How to Grow Butterhead
Butterhead type lettuces are known for their 'buttery' taste and velvety texture, and small loosely formed heads. Relative to most other lettuce types, Butterheads are slightly more tolerant of heat. Even so, they are best planted early or late in the season in spring, away from the intense summer sun. They may be started indoors several weeks prior to the last frost of the season. Partial shade, or a location that receives primarily eastward exposure may be helpful if growing in summer. Butterheads usually need between 55-60 days to reach maturity, so plan your plantings accordingly. Leaves can be collected throughout the growing cycle. Space plants 10-12" apart with 12" between rows.
7 to 14 days, 40F to 85F
Full Sun, Part Shade
DAYS OF HARVEST
55 to 60
Use row covers to protect very early plantings from cold, to protect young plants from insects, and (supported by hoops) to shade crops when warm weather arrives.
Make succession plantings every week or two, and grow several varieties with different maturity dates for a continuous supply. Moisture, stress, and high temperatures, particularly at night, encourage bolting. As the season progresses, plant more bolt-resistant varieties. Locate plants where they will be partially shaded by taller nearby plants, latticework or other screen.
Lettuce has a shallow root system. Keep soil moist to keep plants growing continuously. Mulch to retain moisture and suppress weeds (unless slugs are a problem). Fertilizing can be helpful to promote faster growth, especially a fish emulsion type that is not high in nitrogen that can cause greens to become bitter. Water lightly but consistently.
For fall crops, time maturity around time of first expected frost. Mature plants aren't as tolerant of freezing as seedlings.
Many varieties of lettuce can be harvested as microgreens, baby greens, leaves, or entire plant. Ideally, greens should be collected early in the day, before the onset of midday sun, to prevent wilting.
Microgreens are usually harvested within 2 weeks after germination by cut entire plant just above the ground, once it is around 3-4" tall.
Baby greens are collected when between approximately 28-35 days after germination, and are collected. Looseleaf, butterhead and romaine types can typically be harvested as baby greens, while iceberg lettuce is not suitable as baby greens.

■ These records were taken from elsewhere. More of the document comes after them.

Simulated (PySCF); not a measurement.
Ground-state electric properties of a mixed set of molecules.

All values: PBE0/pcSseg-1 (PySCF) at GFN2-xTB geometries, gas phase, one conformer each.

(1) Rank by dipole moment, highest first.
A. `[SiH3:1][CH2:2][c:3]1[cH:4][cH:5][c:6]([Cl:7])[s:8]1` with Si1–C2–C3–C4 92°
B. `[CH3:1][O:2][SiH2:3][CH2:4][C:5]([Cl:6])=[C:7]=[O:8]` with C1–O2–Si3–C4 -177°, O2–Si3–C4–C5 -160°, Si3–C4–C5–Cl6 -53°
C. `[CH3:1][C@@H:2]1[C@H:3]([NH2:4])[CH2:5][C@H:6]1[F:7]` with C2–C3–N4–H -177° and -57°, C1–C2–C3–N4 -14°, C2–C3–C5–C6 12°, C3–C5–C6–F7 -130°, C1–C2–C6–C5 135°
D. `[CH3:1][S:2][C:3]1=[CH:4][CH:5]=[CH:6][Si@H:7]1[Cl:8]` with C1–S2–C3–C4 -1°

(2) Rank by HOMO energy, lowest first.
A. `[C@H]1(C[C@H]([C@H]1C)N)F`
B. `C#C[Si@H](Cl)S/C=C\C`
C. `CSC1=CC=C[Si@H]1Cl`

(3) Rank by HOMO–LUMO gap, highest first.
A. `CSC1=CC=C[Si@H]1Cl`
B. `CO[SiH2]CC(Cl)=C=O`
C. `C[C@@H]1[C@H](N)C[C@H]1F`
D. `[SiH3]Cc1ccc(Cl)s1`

'Mature leaves' can be harvested from all type of lettuce except for iceberg any time in the growing cycle, until a central stem begins to form. This indicates the plant is preparing to bolt to seed, and greens collected from such plants are often too bitter for consumption.
Entire plants can be harvested in mid-development while the leaves are still plump and tender, but before a stem has started to form. Many varieties of looseleaf lettuce can be harvested numerous times during a single growing season after being cut approximately 1" above the ground.
Some other general guidelines when collecting the entire plant:
Leaf lettuce can be cut as soon as it is large enough to use, usually in 50 to 60 days from planting. Cutting every other plant at the ground will give remaining plants more space for growth.
Romaine and Butterhead lettuce can be harvested in about 60 to 70 days from planting.
Iceberg (crisphead) varieties take longer and should be harvested as soon as a head develops but before outer leaves turn brown. If seed stalks appear, pick the lettuce immediately and store in the refrigerator to prevent bitterness. To store lettuce first wash it well by immersing in water and swishing it around. Place it in a colander and rinse then drip dry. Do this especially if you have used chemicals on your crop. When it is dry place it in a plastic bag in the refrigerator or wrap in paper towels and place in a bowl in the refrigerator. It keeps best at 32 degrees with 96% humidity. Avoid storing lettuce with apples, pears or bananas as they release a natural ripening agent that will cause brown spots and the leaves will decay quickly.
Rubbing separates the plumes and chaff from the seeds. When completely dry, shake the flower stems in the bag. Rub the seed heads between your hands to release more seeds. Put the seed through a fine mesh sieve that allows the seeds through but retains the chaff and plumes; this will give relatively clean seed. Winnowing is difficult because seeds and chaff are about the same size and weight. For extra cleaning use reverse screening, with a smaller mesh that retains the seed but lets small pieces or chaff and plume through. The dust produced during cleaning causes irritation to the lungs and eyes. If cleaning large amounts use a mask and goggles or clean outdoors.